Opinion: REINing regs in
By Kevin McCarthy and Peter Roskam
“Please don’t challenge us with more rules and regulations from Washington.” That was the plea to President Obama from Rock Katschnig, an Atkinson, Ill.-based soybean farmer and small-businessman at an August town-hall meeting.
While Mr. Katschnig was specifically referencing his opposition to the Administration’s imposed Farm Dust rule, a rule that if implemented would affect America’s 1.8 million farmers, his sentiments have become an all too common refrain from American businesses of all sizes across countless sectors.
Appropriate and responsible regulations are important, helping to keep us safe and our environment clean. Yet Washington has become a red-tape factory stunting job creation with a dizzying amount of federally imposed regulations written by unaccountable bureaucrats with little or no regard for the jobs each will cost.
The sheer amount and breadth of the administration’s proposed regulations make it impossible to address each and every one. Yet we can take action to stop the most excessive and economically-devastating regulations. Right now, the Obama Administration has 4,257 new regulations in the works, 219 of which will cost over $100 million annually – 15 percent more than last year. At a time when job creators are fighting to survive in an already tough economy, thousands of additional regulations will only result in significantly fewer jobs – hitting small businesses particularly hard.
Fortunately there is a bipartisan solution to this regulatory madness. Later today, the House will vote on commonsense legislation requiring congressional approval for regulations that cost businesses over $100 million annually.
The REINS Act (Regulations from the Executive in Need of Scrutiny) would ensure that regulations that make sense become the law of the land, while those that would devastate job growth are shelved. On top of ensuring that unelected bureaucrats do not impose these behind a cloak of darkness, the REINS Act would also bring transparency and accountability to an all-too-secretive policymaking arena.

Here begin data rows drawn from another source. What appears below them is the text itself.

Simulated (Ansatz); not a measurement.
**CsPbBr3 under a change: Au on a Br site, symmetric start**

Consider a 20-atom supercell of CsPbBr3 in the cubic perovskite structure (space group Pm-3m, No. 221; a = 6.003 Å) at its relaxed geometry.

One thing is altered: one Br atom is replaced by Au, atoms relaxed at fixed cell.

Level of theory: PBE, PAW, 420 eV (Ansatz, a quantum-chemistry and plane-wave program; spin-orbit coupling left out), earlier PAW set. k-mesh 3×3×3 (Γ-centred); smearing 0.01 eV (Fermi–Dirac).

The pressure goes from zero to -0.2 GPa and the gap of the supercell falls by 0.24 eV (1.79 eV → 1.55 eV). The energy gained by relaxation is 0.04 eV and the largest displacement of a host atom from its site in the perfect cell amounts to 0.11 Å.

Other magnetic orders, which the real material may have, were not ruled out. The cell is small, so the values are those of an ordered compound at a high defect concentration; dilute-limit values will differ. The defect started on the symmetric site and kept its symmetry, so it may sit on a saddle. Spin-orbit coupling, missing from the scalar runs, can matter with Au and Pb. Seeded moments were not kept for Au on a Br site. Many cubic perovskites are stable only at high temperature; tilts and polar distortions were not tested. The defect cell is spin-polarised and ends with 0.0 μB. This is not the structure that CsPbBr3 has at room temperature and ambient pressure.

All this fall, congressional Republicans have listened to job creators about the crushing effects of Washington regulations: as guests of Speaker Boehner during September’s joint session, in meetings with members, and in countless other venues at home and in Congress.
Spencer Weitman, a job creator from Alabama’s cement industry who attended President Obama’s joint-session address, told CNBC moments after the speech: “We were going to create jobs. We were going to have construction projects.” This was in reference to the devastating effects of the administration’s cement MACT rule, just one of the 219 regulations with a greater-than-$100 million effect on the economy.
Jeff Rose, of Vantage Data Centers, a California-based wholesale data-center provider, had this message for Washington on a recent visit: “In our experience it’s getting worse.” His colleague, Jennifer Fraser, explained how regulations can hinder their ability to deliver their product: “Part of our niche is speed to market . . . and the restrictions from a permitting perspective can put a project back nine months, ten months, 15 months.”
Even more disturbing, the 219 regulations that could each cost the economy over $100 million would have a disproportionate impact on small businesses. A recent Small Business Administration study showed the total cost to employers of federal regulations is $1.75 trillion. For businesses with fewer than 20 employees, the per-employee cost was $10,585 — 36 percent higher than larger businesses. Washington needs to be removing barriers to small-business job creation, not adding more roadblocks to recovery.
This is why House Republicans devoted much of the fall legislative calendar to regulations. Today’s REINS Act will be the 15th specific House-passed regulatory-relief bill. Not one has been voted on by the U.S. Senate, even though job creators tell Congress that Washington regulations are destroying their businesses and in turn their employees’ careers. It’s long past time that the Senate votes on these bipartisan bills that would immediately remove barriers to job creation. It’s what American job creators need.
— Rep. Kevin McCarthy (Calif.) is House majority whip and Rep. Peter Roskam (Ill.) is chief deputy whip.